Such tests should not be assigned a percentage or grade. The focus should be on what the test tells the pupil and teacher about the next steps required for the pupils to improve.
Short, specific tasks usually provide better formative information than complex tasks, because they help to highlight the exact misconceptions of a pupil.

Teachers are encouraged to look through all homework, make brief notes and to give ‘whole class feedback’ the following lesson.
Teachers are encouraged to make notes about common errors and add them to the schemes of learning in order to address these potential pitfalls when the topic is delivered in the future.

If teachers wish to give individual written feedback on homework, it should not come in the form of a grade, but should comment on what is specifically good about the work and give one or two suggestions for improvement.
These suggestions may come in the form of follow up tasks (possibly one of the 5R’s: see appendix 1.)
Ideally, the teacher should check that these follow up tasks have been completed, but we do not want to encourage an endless cycle which burdens teachers with unmanageable workload. The follow up tasks should be more work for the pupil than for the teacher.
Teachers should encourage pupils to look back on previous feedback before completing future tasks.

Summative Assessment

The main purpose of summative assessment is to give all stakeholders (pupils, teachers and parents) an idea of how pupils are performing and progressing over time.
In order for this to happen, the results of such assessment needs to be reliable and valid, and to communicate shared meaning.

A twenty minute test will not give a reliable picture of a pupils knowledge and understanding of an entire subject. homework is not a reliable indicator of performance, as the level of time, effort and assistance sought can vary significantly.
In order to be as reliable as possible, they should be long, and ideally set over several different days to allow for pupils having a ‘bad day’.

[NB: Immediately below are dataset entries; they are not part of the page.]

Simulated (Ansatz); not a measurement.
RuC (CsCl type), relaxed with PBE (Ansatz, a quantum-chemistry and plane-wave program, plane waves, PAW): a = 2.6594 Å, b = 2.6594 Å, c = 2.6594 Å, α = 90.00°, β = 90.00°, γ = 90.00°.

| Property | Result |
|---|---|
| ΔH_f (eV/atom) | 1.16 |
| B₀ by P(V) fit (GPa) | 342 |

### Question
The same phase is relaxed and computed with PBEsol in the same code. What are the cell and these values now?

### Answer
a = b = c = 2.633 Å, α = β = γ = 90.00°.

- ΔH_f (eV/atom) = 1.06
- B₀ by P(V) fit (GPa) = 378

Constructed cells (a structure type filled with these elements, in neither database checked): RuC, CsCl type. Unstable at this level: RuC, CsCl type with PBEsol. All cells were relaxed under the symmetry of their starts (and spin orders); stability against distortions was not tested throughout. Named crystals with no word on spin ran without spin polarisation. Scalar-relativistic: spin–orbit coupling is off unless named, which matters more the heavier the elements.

A test on the conditional tense in Spanish will probably not be a valid indicator of how well a pupil will perform in GCSE Spanish. Similarly, the quality of a long-term project will not be a valid indicator for a subject which is assessed by examination.
Tests will be valid if they sample from a large and wide ranging proportion of the expected knowledge and understanding for a pupil of this age.

Shared meaning:
A raw score (e.g. 21 / 30) or percentage (e.g. 53%) does not communicate shared meaning because there is no common basis of understanding. It is not clear to pupils or parents, and to some extent even teachers, whether 21/30 or 53% is a ‘good’ score, nor what ‘good’ even means in this context. In order to communicate shared meaning, summative assessments results should be scaled appropriately.

How do we apply these principles at GES?

Each year group takes part in an extended period of exams towards the end of the academic year.
In year 7 and 8, these tests are sat in classrooms within the normal school timetable.
In year 9 and above, these tests are set in an exam hall over the course of one week. Revision periods are allocated between exams.
Where a department demonstrates that examination is not the most reliable predictor or GCSE success, flexibility will be given as to the method of assessment used.

Each subject is tested at least twice, with the length of exam being related to the number of lessons taught in each subject and the age of the pupils involved.
Pupils in year 7 and 8 can expect at least 2 hours of tests in Maths, English and Science. Pupils in year 9 and above can expect to take at least 3 hours of tests in these subjects. The length of these tests help make them a reliable indicator of a pupil’s performance.
These tests will aim to cover as much of the material taught up to the point as possible, in order to make them a as valid assessment as possible.

Results for each subject will be provided as a standardised score, such that the average score for the year group in each subject is 100 and the standard deviation is 20. This helps us to compare pupils’ performance between subjects and from year to year. See appendix 2 for more detail on this process.

In year 9 and 10, there will also be an indication of what a score of 70, 100 and 130 might mean in terms of a ‘working towards’ GCSE grade. These will be produced using CEM data, alongside assessments from national comparative judgement assessments in English and Maths. This will help to communicate shared meaning to parents, without giving the false impression that we can accurately predict grades at this stage.
In year 11, mock exams will be sat in February and the grades will be reported to parents, alongside that term’s progress report from teachers.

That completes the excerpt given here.